U.S. economy remains fragile despite Wall Street reaching new heights


The State Column, David Keup | June 15, 2014

U.S. economy remains fragile despite Wall Street reaching new heights

Low interest rates and no real big changes in the economy are early indicators of a downturn.


As the stock market continues to boom, financial experts and economists in the U.S. are grappling with dual realities.  Philly.com reported on June 14 that experts on the economy are saying that the U.S. economy seems fragile, and the labor participation rate is lousy.

“When companies are doing well, stock prices do well, so the economy must steam full ahead,” says Esme Faerber, professor of business at Rosemont College. “But it often doesn’t work that way.”

Experts say that these conflicting realities are confusing. Financial assts are reaching new heights, prompting some market-watchers to wonder whether another crash lurks around the corner. But, stocks buyers are complacent. The so-called fear gauge, the CBOE Volatility Index, is nearing its historic low of 9.89 in January 2007 – just before the world economy and the markets plummeted and launched the Great Recession.

So what to make of these incongruities? The economy is at an inflection point, experts say. “We sometimes see this sort of paradox between economic conditions and the financial markets. The reason is, the stock market reflects sentiment right now, as well as economic fundamentals in the future,” says Joe Davis, global chief economist at Vanguard in Conshohocken.

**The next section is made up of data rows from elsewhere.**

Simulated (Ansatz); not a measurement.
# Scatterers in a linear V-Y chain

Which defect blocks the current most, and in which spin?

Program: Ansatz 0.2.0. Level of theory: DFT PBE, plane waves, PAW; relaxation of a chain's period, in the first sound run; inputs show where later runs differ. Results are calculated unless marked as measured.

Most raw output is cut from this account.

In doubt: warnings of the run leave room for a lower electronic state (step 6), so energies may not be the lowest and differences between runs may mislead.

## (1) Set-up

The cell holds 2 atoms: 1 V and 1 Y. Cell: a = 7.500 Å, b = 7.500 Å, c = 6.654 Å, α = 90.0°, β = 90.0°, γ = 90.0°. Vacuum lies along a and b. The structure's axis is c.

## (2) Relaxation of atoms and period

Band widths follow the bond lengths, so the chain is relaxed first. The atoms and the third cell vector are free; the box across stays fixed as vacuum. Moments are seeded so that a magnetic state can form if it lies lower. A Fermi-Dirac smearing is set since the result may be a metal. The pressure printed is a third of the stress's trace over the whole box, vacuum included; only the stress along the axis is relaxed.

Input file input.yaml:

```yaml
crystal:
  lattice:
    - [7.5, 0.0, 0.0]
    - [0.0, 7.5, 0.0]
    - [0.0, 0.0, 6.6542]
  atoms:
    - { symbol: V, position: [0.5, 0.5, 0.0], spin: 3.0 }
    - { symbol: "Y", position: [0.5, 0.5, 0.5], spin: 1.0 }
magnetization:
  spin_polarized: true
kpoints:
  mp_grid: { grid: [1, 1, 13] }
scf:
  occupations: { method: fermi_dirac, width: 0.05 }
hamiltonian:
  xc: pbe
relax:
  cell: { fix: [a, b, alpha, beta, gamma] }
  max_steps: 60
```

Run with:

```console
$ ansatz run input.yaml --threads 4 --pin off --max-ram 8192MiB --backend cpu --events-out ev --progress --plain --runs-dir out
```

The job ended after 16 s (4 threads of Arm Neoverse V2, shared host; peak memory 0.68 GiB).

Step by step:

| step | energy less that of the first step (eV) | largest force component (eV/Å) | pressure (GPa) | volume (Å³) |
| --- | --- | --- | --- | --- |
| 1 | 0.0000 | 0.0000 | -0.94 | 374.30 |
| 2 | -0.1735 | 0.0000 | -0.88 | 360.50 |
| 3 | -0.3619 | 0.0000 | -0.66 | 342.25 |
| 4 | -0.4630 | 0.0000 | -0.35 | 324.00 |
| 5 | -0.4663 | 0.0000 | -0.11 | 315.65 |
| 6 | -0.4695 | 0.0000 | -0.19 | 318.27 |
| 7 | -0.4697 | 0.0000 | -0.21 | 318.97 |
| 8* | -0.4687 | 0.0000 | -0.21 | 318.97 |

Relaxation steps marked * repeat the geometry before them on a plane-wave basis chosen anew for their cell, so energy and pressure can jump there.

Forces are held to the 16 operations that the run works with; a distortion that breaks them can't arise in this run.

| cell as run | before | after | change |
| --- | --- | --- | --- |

According to the data service Capital IQ, the biggest buyers of stocks in the first quarter 2014 were the companies of the S&P 500 itself, which cumulatively repurchased $160 billion of their own shares. The S&P 500 has risen 5.4 percent year to date and 22 percent in the last 12 months. However, experts say that as corporate America buys back its own shares and bolsters the markets, they are failing to invest in new business and equipment that could propel the economy.

On the other side of the equation, by keeping interest rates low, the U.S. Federal Reserve is doing everything it can to prevent a feared economic downturn, but at the same time, the central bank recognizes that some financial assets may be overheating.